That prompted a thirty-minute explanation about the distinction between the call to salvation and the call to ministry. What was required, I was told, was then a call to take the gospel out into the world, and perhaps even a fourth call to a specific place in the world. Then they asked me what I thought about what they had said.
I was young and naïve enough to think that when they asked me that, they really wanted my opinion. So I gave them my opinion. “Well, it appears to me,” I told them, “that you all have created a ‘call’ to missions that allows people to be disobedient to what Jesus has already commanded all of us to do.”
That wasn’t the best thing to say. When no one seemed to want to respond to my statement, I looked over at my wife, and I saw that she was quietly crying. I suddenly thought, “Oh no, I may have just cheated Ruth out of ever getting to fulfill her calling to Africa–because I didn’t know the denominational code words.”
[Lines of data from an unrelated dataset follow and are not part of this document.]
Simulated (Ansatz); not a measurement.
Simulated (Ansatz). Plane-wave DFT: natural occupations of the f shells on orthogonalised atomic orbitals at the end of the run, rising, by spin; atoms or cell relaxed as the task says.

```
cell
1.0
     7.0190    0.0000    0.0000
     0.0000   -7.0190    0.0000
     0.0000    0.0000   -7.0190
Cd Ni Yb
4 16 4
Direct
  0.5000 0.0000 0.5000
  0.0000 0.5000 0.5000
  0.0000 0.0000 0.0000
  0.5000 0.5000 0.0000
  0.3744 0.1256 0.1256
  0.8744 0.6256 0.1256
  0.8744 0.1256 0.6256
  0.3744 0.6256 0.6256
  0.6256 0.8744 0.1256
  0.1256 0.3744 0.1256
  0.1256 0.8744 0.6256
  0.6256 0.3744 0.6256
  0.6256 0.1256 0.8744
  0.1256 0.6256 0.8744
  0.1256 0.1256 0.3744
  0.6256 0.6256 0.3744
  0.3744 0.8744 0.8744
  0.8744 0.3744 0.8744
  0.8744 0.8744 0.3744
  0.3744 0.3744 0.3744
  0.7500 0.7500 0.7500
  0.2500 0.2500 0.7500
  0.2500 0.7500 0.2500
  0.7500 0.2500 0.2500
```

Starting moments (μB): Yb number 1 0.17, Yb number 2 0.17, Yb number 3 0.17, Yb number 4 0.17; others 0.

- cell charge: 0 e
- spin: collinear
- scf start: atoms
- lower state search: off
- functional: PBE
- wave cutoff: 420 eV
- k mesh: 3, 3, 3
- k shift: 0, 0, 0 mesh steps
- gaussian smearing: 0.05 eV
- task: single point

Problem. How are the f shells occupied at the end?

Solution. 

Somehow the committee voted to approve our appointment anyway. I was thrilled about that, but I simply couldn’t understand the distinction that they were making between these different calls.
And, honestly, I still don’t understand that.
When I share with churches today, I often suggest that people read Matthew 28. When I read that chapter, I notice that Jesus never says if or whether you go; He simply talks about where you go! God may have to give instructions about the location—the where. But there is nothing to negotiate about the command to go—God has already made our primary task perfectly clear. When I tried to explain that to the appointment committee in 1983, I just about ended our appointment process on the spot.
As I read I didn’t know whether to laugh or cry.